Equal Employment Opportunity Commission v. JBS USA, LLC
Filing
115
ORDER denying 64 Defendant's Motion to Dismiss Amended Complaint in Intervention (Abade, et al.) pursuant to Docket No. 99 and this order. By Judge Philip A. Brimmer on 8/4/11.(mnfsl, )
IN THE UNITED STATES DISTRICT COURT
FOR THE DISTRICT OF COLORADO
Judge Philip A. Brimmer
Civil Action No. 10-cv-02103-PAB-KLM
EQUAL EMPLOYMENT OPPORTUNITY COMMISSION,
Plaintiff,
and
IRAQ ABADE, et al.,
Plaintiffs-Intervenors,
v.
JBS USA, LLC,
d/b/a JBS Swift & Company,
Defendant.
ORDER
This case involves allegations of national origin, religious, and ethnic
discrimination at a meat packing plant in Greeley, Colorado owned and operated by
JBS USA, LLC (“JBS”). It is before the Court on a response to the Court’s order for
further briefing by Iraq Abade and approximately 103 other employees or former
employees of defendant (collectively “the Abade intervenors”). In its order on several
motions to dismiss [Docket No. 99], the Court directed the Abade intervenors to file
supplemental briefing on the ability of those intervenors who did not file charges of
discrimination to rely on the single filing rule. The Abade intervenors filed this
supplemental briefing [Docket No. 107], JBS responded to it [Docket No. 111], and the
Abade intervenors replied [Docket No. 114].

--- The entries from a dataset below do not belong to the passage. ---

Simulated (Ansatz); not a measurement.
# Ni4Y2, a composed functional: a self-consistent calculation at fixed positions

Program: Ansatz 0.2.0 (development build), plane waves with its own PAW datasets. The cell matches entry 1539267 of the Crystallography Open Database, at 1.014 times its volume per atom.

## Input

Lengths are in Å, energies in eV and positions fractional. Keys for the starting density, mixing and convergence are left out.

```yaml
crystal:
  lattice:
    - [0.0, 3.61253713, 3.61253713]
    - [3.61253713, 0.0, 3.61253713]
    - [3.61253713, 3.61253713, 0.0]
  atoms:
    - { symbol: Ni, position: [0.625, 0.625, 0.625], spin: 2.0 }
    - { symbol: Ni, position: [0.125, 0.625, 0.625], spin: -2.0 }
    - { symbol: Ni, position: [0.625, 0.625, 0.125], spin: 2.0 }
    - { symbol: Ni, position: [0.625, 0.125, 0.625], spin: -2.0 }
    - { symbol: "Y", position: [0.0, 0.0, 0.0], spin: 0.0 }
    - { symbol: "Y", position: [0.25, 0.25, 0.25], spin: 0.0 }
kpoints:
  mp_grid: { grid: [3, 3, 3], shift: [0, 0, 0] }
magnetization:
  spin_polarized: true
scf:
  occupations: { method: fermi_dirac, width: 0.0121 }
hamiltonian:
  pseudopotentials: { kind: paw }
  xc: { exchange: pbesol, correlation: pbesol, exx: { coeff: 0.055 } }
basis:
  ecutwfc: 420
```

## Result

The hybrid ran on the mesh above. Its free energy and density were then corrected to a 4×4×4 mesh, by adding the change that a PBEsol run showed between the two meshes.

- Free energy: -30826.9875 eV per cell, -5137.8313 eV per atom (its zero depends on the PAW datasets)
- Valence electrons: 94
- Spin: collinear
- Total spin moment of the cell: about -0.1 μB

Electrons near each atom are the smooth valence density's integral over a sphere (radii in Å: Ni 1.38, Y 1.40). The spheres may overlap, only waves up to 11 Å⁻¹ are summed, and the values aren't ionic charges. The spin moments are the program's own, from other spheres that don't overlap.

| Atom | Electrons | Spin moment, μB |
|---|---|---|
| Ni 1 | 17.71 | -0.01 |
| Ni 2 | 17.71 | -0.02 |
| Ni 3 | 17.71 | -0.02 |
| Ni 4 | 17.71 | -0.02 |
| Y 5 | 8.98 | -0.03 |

In its previous order, the Court found that some of the Abade intervenors had
filed properly exhausted claims, on which intervenors who did not file claims could
potentially piggyback. The Court also discussed the parameters of the single filing rule
in the Tenth Circuit. See Docket No. 99 at 22-23. However, the Court was without
sufficient information to determine whether those Abade intervenors who had not filed
claims could, in fact, piggyback on the claims of those who had. The Court noted that
“[a]pplication of the single filing rule requires assessment of the content and time frame
of the claims of both those individuals who filed charges and those who did not,” but
that, in their complaint, the Abade intervenors only provided their names and the dates
of their employment. See id. at 23. Moreover, the Court could not discern which
intervenors had filed charges with the EEOC and which had not. Therefore, the Court
ordered the Abade intervenors to file a brief “summar[zing] the fact[s] underlying” the
claims of those intervenors who did not file charges and attach the properly exhausted
charge upon which each intervenor intended to piggyback. See id. at 30.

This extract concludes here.